GLAM/Newsletter/December 2019/Contents/Norway report
|
Plaintext Wikipedia dumps for the National Library
ByText dumps from Wikipedia to The National Library; Språkbanken - a language technology resource collection for Norwegian
Like Wikimedia Norge did last year, we supplied plaintext copies of Wikipedia content to the National Library division, Språkbanken, which is a corpus of texts in Norwegian and Sámi languages in December 2019. This time, it was texts from talk pages they requested, since that is somewhat closer to natural or informal language than what article texts are.
Here is more info the National Library division, Språkbanken /Language bank work:
"Språkbanken offers digital language resources for use in research and in the development of language technology. The resources can be downloaded from Språkbanken’s website free of charge. The collection is expanding continuously.

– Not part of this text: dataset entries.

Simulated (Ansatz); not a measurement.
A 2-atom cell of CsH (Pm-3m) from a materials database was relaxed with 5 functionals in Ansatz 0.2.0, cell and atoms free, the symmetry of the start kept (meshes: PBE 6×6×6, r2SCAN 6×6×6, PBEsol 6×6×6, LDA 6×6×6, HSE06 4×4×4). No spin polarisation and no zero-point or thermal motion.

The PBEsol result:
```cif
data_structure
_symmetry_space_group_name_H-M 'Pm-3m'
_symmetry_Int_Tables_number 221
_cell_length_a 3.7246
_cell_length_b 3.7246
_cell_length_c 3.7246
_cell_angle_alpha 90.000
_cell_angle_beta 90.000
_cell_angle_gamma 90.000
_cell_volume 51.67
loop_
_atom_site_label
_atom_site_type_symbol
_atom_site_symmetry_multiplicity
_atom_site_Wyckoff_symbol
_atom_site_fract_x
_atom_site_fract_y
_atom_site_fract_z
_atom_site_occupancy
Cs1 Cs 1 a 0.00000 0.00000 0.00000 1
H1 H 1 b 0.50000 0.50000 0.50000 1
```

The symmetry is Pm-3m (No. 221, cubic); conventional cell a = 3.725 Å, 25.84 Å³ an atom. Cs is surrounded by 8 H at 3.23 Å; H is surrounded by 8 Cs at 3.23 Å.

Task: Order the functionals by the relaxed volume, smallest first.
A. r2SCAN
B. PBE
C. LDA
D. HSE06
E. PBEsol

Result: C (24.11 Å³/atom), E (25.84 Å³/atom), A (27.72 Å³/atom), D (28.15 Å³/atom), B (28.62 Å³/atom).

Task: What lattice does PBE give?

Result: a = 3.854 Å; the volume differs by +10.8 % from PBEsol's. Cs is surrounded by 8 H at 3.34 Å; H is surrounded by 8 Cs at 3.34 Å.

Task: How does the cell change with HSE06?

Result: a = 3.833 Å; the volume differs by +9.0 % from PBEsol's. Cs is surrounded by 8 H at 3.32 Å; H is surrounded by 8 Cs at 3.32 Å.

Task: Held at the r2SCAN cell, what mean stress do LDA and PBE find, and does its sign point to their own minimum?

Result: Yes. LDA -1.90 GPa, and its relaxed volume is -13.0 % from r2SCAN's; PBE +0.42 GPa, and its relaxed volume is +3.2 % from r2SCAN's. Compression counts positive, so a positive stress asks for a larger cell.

Språkbanken is a service to that part of the ICT-industry which works with the development of language-based ICT-solutions, to researchers within language technology and linguistics, and to public enterprises which develop electronic solutions for public services. Among other things, Språkbanken contains corpora of written and spoken language, i.e. large collections of text and speech in machine-readable format.
Språkbanken is a national infra-structure initiative designed to ensure that language technology solutions based on the Norwegian language will be developed, and thereby prevent domain loss of Norwegian in technology-dependent areas." (link)